Quantum computing revealed as next cyber security threat

Lehi, Ut

A new study from Digicert, Inc. reveals that 71 percent of global organisations see the emergence of quantum computers as a large threat to security. Most anticipate tangible quantum computer threats will begin arriving within three years. The survey was conducted by Rerez Research in August 2019, within 400 enterprise organisations in the U.S., Germany and Japan from across critical infrastructure industries.

Quantum computing is on the minds of many and is impacting their current and future thinking. Slightly more than half (55 percent) of respondents say quantum computing is a “somewhat” to “extremely” large security threat today, with 71 percent saying it will be a “somewhat” to “extremely” large threat in the future. The median prediction for when PQC would be required to combat the security threat posed by quantum computers was 2022, which means the time needed to prepare for quantum threats is nearer than some analysts have predicted.

With the threat so clearly felt, 83 percent of respondents say it is important for IT to learn about quantum-safe security practices. The top three worries expressed concerning the implementation of PQC were high costs to battle and mitigate quantum threats; data stolen today is safe if encrypted, but quantum attacks will make this data vulnerable in the future; encryption on devices and applications embedded in products will be susceptible.

Almost all respondents reported they are discussing at least one tactic to prepare for quantum computing, but two in five see this as a difficult challenge. The top challenges in this respect include, cost lack of staff knowledge and worries that TLS vendors will not have upgraded certificates in time.

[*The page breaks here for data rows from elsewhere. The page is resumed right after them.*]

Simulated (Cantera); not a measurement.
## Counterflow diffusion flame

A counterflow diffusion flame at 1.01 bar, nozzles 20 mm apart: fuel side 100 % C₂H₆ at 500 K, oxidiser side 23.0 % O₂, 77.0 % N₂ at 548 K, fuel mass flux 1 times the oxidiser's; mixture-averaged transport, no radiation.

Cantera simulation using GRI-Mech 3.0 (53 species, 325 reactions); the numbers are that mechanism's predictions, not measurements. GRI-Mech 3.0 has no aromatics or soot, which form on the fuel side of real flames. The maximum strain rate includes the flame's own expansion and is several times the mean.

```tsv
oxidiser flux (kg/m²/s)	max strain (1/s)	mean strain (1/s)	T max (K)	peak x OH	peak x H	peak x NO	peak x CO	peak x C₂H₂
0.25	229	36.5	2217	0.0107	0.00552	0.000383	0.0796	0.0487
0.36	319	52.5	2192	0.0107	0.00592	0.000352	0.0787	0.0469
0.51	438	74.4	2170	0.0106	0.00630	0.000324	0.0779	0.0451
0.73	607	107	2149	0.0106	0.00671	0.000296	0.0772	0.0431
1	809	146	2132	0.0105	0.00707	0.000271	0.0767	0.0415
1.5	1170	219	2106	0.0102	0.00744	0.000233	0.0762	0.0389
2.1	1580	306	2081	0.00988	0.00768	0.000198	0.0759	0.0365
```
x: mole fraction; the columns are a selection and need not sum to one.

“It is encouraging to see that so many companies understand the risk and challenges that quantum computing poses to enterprise encryption,” said Tim Hollebeek, Industry and Standards Technical Strategist at Digicert. “With the excitement and potential of quantum technologies to impact our world, it's clear that security professionals are at least somewhat aware of the threats that quantum computers pose to encryption and security in the future. With so many engaged, but lacking good information about what to do and how to prepare, now is the time for companies to invest in strategies and solutions that will help them get ahead of the game and not get caught with their data exposed when the threats emerge."

Enterprises are beginning to prepare for quantum computing, with a third reporting they have a PQC budget and another 56 percent working on establishing a PQC budget. In terms of specific activities, not surprisingly, “monitoring” was the top tactic currently employed by IT. Understanding their organisation’s level of crypto-agility came next. This reflects the understanding that when the time comes to make a switch to PQC certificates, enterprises need to be ready to make the switch quickly and efficiently.

The top three current IT tactics were understanding the organisation’s current level of risk, building knowledge about PQC and developing TLS best practices.

The Digicert 2019 Post Quantum Crypto Survey points to three best practices for companies ready to start planning their strategies for securing their organisations for the quantum future.  First, know your risk and establish a quantum crypto maturity model;  understand the importance of crypto-agility in your organisation and establish it as a core practice.  And finally, work with leading vendors to establish digital certificate best practices and ensure they are tracking PQC industry progress to help you stay ahead of the curve, including with their products and solutions. Change rarely happens quickly, so it’s better not to wait, but to address your crypto-agility now.